The Bellevue Inn, a South Memphis motel featured in an Aug. 24 Daily News story about prostitution, was closed as a public nuisance Tuesday by the Shelby County District Attorney General's Office.

The motel at 1250 S. Bellevue Blvd. was shut down for "drug trafficking and prostitution," said Shelby County District Attorney General Bill Gibbons. The owner and manager of the motel, Bhagwati Patel, also was arrested for promoting prostitution.

The police began monitoring the motel after The Daily News story first published, said George Buzard, owner of Gates Lumber, which is directly across the street from the motel. Buzard was a source in The Daily News' investigation.

Other motels closed under court orders citing the same reasons - repeated arrests on the property for drug- and prostitution-related offenses - were the Lamplighter Inn at Bellevue and Lamar Avenue and the Garden Inn and Royal Inn on American Way.

The owners of all four properties are due to appear in General Sessions Civil Court Friday before Environmental Court Judge Larry Potter.

The prosecutor's office will take the position that the Bellevue Inn should not be allowed to reopen because this is the second time the motel has been closed as a public nuisance, Gibbons said after supervising the "Operation Heartbreak Hotel" closing of all four motels Tuesday afternoon.

The show goes on

Reached by phone shortly after the Blue Crush Organized Crime Unit and other police officers were at the motel to shut it down, Buzard said he was glad to finally see some action taken against the motel owners. He also said before they left, one of the officers visited to let him know what was going on and even left him with a souvenir: a duplicate flyer like the ones posted on the motel announcing its closure.

Buzard said he began working in cooperation with police officials shortly after The Daily News article published.

"I think it's fantastic," he said of the closures, adding how determined illegal workers seemed to carry on their business across the street from him. "It's kind of interesting, but after police left, hookers were still working out of the place. I can't believe this woman was standing out there in the rain under an umbrella."

High crimes and misdemeanors

During undercover investigations by both the Memphis Police Department and the West Tennessee Drug Task Force, dating back to Nov. 7, undercover officers posed as prostitutes and clients and rented rooms on an hourly basis at the Bellevue Inn.

Also, at the Garden Inn & Suites at 3419 American Way, a Memphis police officer was shot Jan. 25 while executing a search warrant. A woman who was used as a shield by 35-year-old Albert Taylor, the man charged in the shooting, also was shot during the attack.

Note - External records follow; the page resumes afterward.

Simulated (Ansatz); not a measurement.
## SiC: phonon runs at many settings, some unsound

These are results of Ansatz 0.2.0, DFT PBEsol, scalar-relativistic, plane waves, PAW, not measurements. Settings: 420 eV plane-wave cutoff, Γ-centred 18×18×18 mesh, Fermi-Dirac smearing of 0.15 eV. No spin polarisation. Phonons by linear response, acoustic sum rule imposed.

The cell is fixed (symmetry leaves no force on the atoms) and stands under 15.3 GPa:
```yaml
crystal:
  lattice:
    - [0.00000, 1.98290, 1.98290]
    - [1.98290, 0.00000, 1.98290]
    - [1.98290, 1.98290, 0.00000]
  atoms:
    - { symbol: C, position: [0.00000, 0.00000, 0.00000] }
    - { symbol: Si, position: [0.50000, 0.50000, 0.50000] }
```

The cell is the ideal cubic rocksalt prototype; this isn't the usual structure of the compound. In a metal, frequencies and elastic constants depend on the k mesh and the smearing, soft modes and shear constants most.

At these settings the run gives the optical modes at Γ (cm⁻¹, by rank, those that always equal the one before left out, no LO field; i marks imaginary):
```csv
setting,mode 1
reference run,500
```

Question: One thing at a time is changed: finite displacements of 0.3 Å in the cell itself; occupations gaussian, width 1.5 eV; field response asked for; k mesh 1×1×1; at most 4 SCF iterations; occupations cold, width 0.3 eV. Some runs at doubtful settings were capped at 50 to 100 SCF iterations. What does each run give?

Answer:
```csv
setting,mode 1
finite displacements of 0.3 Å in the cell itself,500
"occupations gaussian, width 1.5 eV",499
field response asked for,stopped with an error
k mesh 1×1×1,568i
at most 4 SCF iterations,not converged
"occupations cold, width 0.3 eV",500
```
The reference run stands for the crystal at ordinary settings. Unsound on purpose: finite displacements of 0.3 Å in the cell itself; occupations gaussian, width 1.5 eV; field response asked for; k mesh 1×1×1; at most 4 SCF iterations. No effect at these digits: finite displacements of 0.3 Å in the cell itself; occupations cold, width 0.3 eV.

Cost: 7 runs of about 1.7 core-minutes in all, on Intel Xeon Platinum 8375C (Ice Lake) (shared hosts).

Since Jan. 26, 2007, Memphis police responded to more than 89 complaints of criminal activity at the Garden Inn, including robberies, shootings, underage prostitution and drug sales.

Buzard expressed his hope that this would be a permanent closure for all the properties, especially the two near his business at 1253 S. Bellevue Blvd.

"You know these things are a nuisance," Buzard said. "You have kids walking up and down the street coming from Hamilton High School; it's just not a healthy environment. And, of course, it's against the law."

Lt. Chris Moffatt, who attended a press conference Tuesday afternoon announcing the motel closures, also expressed a hope that the closures would be made permanent after Friday's court hearing.

"I think this will have a greater impact than arresting the same prostitutes three times a week," he said. "I really hope we will be able to keep these closed."

In most nuisance cases, the businesses are closed temporarily. They are allowed to reopen after owners agree to take specific measures to curb crime.

"We're not interested in any consent order to reopen the property," Gibbons told about 200 members of the Apartment Association of Greater Memphis Tuesday afternoon.

Gibbons came to the luncheon directly from supervising the closing of the Bellevue Inn and the three other motels.

"They were already under a consent order as a result of illegal activities a couple of years ago," he said. "We feel they've had their one free bite at the apple. At this point, they don't need another one."

Power of the press

The Daily News conducted a month-long investigation of prostitution last summer.

Prostitution arrests along Bellevue, including at the Bellevue Inn, accounted for about 20 percent of the 729 prostitution-related arrests Memphis police had made to that point in 2007.

In The Daily News' August story, Buzard told of seeing women lift their skirts to entice people driving down the street.

"I can see this going on, so I know what they're doing," he said. "And the motel (owners) know what they're doing and they're not doing anything about it."

The nuisance statute is a state law that usually results in businesses being allowed to reopen once they have agreed to take specific steps to curb crime on and around their properties. Gibbons has used it against motels, bars and even the Pepper Tree apartment complex in Whitehaven as a way of addressing quality-of-life issues.

Senior reporter Bill Dries contributed to this story.